The internecine conflict of the past two decades has pitted the Muslim government of President Omar Hassan Ahmed Al Bashir against the predominantly Christian and animist southerners led by Dr. John Garang. The fighting has virtually destroyed great swathes of the southern region of Sudan in the continent's longest running civil war. Fighting broke out between the two sides in 1983 when the rebel movement took up arms against the Khartoum regime demanding greater autonomy and a share of wealth.

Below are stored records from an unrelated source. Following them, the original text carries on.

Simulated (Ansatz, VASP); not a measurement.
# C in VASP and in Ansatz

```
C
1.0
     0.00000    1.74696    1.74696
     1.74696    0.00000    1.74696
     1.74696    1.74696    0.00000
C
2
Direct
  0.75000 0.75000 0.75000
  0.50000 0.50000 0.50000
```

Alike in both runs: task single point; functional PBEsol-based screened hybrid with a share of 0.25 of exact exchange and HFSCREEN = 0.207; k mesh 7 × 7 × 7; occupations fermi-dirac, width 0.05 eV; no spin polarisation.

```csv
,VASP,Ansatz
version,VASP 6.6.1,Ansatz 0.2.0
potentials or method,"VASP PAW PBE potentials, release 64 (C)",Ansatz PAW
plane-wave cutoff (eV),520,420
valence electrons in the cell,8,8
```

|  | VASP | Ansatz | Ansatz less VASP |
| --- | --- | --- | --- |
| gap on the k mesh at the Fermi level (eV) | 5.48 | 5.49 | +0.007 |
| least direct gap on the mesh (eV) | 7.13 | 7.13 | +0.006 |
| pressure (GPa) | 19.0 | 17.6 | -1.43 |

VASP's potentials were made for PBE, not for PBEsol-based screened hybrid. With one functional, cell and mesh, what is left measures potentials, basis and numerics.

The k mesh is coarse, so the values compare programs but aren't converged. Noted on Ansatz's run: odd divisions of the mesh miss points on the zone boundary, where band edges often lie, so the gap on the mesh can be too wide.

Another significant factor that has played a pivotal role in the conflict is Sudan's comprehensive oil and gas reserves, much of which is found in the country's southern regions. In spite of substantial production and in particular the export of oil beginning only toward the end of 1999, it now accounts for over 70% of the country's total export revenue. Current production levels stand at 320,000 barrels per day. With much of Sudan's natural resource potential considered as greatly under-explored, the final cessation of hostilities between the two main protagonists in the north/south war should now allow for that potential to be realised. The deal, however, does not encompass the fighting in the Darfur region in the west of the country.

THE OIL DEBATE

At the beginning of 2004, Sudan's proven oil reserves were estimated to be at 563m barrels, more than double the predictions of three years earlier. Recoverable estimates are placed in the region of 800m barrels. Despite these prospective reserves, economic development has been slow in Sudan due to continued fighting and the high-risk nature of investment deterring potential overseas financiers. Moreover, the US placed sanctions against the Khartoum regime in November 1997 as a result of its atrocious human rights record and its sponsorship of international terrorism. The sanctions prohibited trade between the two countries and any investment by American companies or individuals in Sudan.

Petroleum exploration in Sudan began during the 1960s, when the Chevron Oil Company started offshore drilling in the Red Sea. Later that decade and during the 1970s, Chevron discovered several oilfields around towns in the south of the country. However, due to the eruption of fighting between government and rebel forces, it abandoned its operations in the area in 1985. With Chevron's withdrawal, the government split its concession into a number of smaller blocks, with the Canadian firm Arakis Energy obtaining the rights to the operation north of the town of Bentiu in 1993. Three years later, Arakis agreed to join a consortium of the Greater Nile Petroleum Operating Company (GNPOC), comprised of the Chinese National Petroleum Corporation (40%), Petronas of Malaysia (30%), Sudapet (5%) and Arakis (25%), which dominates the country's oilfields.

Of greatest significance in this group is the stake held by the Chinese. Yet the relationship between China and Sudan runs deeper than simply oil provider and oil consumer. Because of the unavoidable links between the extraction of oil and the procurement of arms by the government to fight the southern rebels, the exploitation of the country's natural resources has long been a controversial matter. A vast array of modern weaponry including tanks, warplanes, bomber aircraft, helicopters and small arms that were made in China helped proliferate the war and contribute towards the government's programme against the SPLA.

Human rights organisations have long charged that the Khartoum regime has used the revenue from oil sales to increase its war effort and commit wholesale human rights abuses against civilians living on ancestral lands within the vicinity or near oilfields. …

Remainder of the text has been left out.